Victory! Oil drilling plans off Portuguese coast stopped after NGOs' legal action
But the battle continues...
Petrol companies Galp and Eni have abandoned their plans to drill for oil and gas off the southwest coast of Portugal, according to their press release issued last week. This decision follows a hard-won victory for conservationists who fought the plan in court – and are still grappling with legal costs.
With the support of Portuguese government, Galp-Eni intended to drill for oil and gas off the Algarve, right next to a protected area. A coalition of local and national environmental NGOs, including SPEA (BirdLife Portugal) and other concerned parties, including private citizens, have fought against this plan in court. They argued that drilling here not only poses a serious risk to an important natural heritage site, but also to the lives and livelihoods of people in a region that is heavily dependent on tourism.
After a long, convoluted process, the court temporarily suspended the group’s license in August, preventing the drilling which was due to start in September. Meanwhile, environmentalists were moving forward with legal action to permanently revoke the access. Although both the Portuguese government and the Galp-Eni group were appealing the court’s decision, their press release indicates that they have given up on their plans. The legal implications of the announcement, alongside the Portuguese government’s position on the matter, are still unclear.
The NGOs who led this battle to victory are still trying to cover the costs of the legal action. You can contribute to their crowdfunding campaign to help pay their legal fees here: palp.pt/crowdfunding.
The proposed drill-site, off the West coast of the Algarve, sits just outside an area which is protected under both the Birds and Habitats Directives, and is proposed to become a Marine Protected Area under the Marine Strategy Framework Directive.
The area is important for migratory cetaceans such as Minke Whales (Balaenoptera acutorostrata) and Fin Whales (Balaenoptera physalus) who use it in their journeys between the North Atlantic and Mediterranean. It also hosts Harbour Porpoises (Phocoena phocoena) and Bottlenose Dolphins (Tursiops truncatus) – species whose echolocation would be seriously impacted by the noise this work would create. Drilling for oil and gas in the region would also pose risks for the migratory seabirds that use the area as a flyway, such as the threatened Balearic Shearwater (Puffinus mauretanicus) and the Northern Gannet (Morus bassanus).

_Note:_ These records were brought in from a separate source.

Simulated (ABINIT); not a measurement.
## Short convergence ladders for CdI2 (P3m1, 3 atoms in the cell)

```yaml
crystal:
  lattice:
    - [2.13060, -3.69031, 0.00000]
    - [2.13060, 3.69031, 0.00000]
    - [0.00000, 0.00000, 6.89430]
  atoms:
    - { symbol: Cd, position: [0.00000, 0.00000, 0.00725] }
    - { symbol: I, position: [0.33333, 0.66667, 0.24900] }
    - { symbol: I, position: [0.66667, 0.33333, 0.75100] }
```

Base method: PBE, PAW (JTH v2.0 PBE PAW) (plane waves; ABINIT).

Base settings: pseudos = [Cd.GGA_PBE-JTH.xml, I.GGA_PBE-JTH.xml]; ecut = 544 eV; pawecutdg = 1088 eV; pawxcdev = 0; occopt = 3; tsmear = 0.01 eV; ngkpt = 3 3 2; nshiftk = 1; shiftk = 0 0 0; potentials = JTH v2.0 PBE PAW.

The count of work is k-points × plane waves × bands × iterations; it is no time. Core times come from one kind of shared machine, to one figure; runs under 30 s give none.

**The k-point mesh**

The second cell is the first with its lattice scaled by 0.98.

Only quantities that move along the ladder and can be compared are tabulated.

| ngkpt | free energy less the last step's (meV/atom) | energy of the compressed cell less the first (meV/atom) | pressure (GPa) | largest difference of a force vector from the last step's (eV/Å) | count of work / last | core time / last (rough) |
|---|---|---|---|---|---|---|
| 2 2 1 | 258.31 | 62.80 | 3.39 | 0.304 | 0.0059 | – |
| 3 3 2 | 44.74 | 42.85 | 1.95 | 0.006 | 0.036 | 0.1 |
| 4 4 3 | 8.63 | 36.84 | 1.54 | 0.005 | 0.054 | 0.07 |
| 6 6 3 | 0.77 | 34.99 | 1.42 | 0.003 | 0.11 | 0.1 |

The day-to-day operations at a drill site – not to mention the serious destruction that could be created by potential oil leaks or spills – would pose serious threats to the diversity of life in this area, from the reefs near the shore to the deep sea habitats of an underwater canyon. Vulnerable species such as the Killer Whale (Orcinus orca), Basking Shark (Cetorhinus maximus), Atlantic Bluefin Tuna (Thunnus thynnus), Loggerhead Turtle (Caretta caretta), and Red Coral (Corallium rubrum) could be at risk.